Institute of Polish Language (Polish Academy of Sciences)
Abstract
In this paper, I introduce a very simple method of computing relative word frequencies for authorship attribution and similar stylometric applications. The proposed method outperforms classical most-frequent-word approaches by a few percentage points.
Introduction
In a vast majority of stylometric studies, relative frequencies of the most frequent words (MFWs) are used as the language features to betray the authorial “fingerprint”. A vector of such relative word frequencies is then passed to one of the multidimensional machine-learning classification techniques, ranging from simple distance-based lazy learners, such as Delta (Burrows, 2002; Evert et al., 2017), to sophisticated neural network setups (Gómez-Adorno et al., 2018).

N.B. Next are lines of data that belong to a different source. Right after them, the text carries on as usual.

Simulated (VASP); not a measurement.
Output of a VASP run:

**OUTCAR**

Even if alternative types of features have been introduced (Peng et al., 2003; Hirst and Feiguina, 2007; Lučić and Blake, 2013) and tested in controlled experiments (Eder, 2011), the standard approach relying of word frequencies continues to be predominant in the field (Grieve, 2007; Stamatatos, 2009). In this paper, I propose to count the relative frequencies in a slightly different way, in order to better capture the authorial choice of words.
Words that (might) matter
The notion of relative word frequencies is fairly simple. We count all the tokens belonging to particular types (e.g. all the attestations of the word “the”, followed by the attestations of “in”, “for”, “of” etc.), and for each word, we divide the number of types by the total number of words in a document. Consequently, each word frequency is equal to its percentage within the document (e.g. “the” = 0.0382), and all the frequencies sum up to 1. The reason of converting occurrences to relative frequencies is obvious: by doing so, one is able to reliably compare texts that differ in length.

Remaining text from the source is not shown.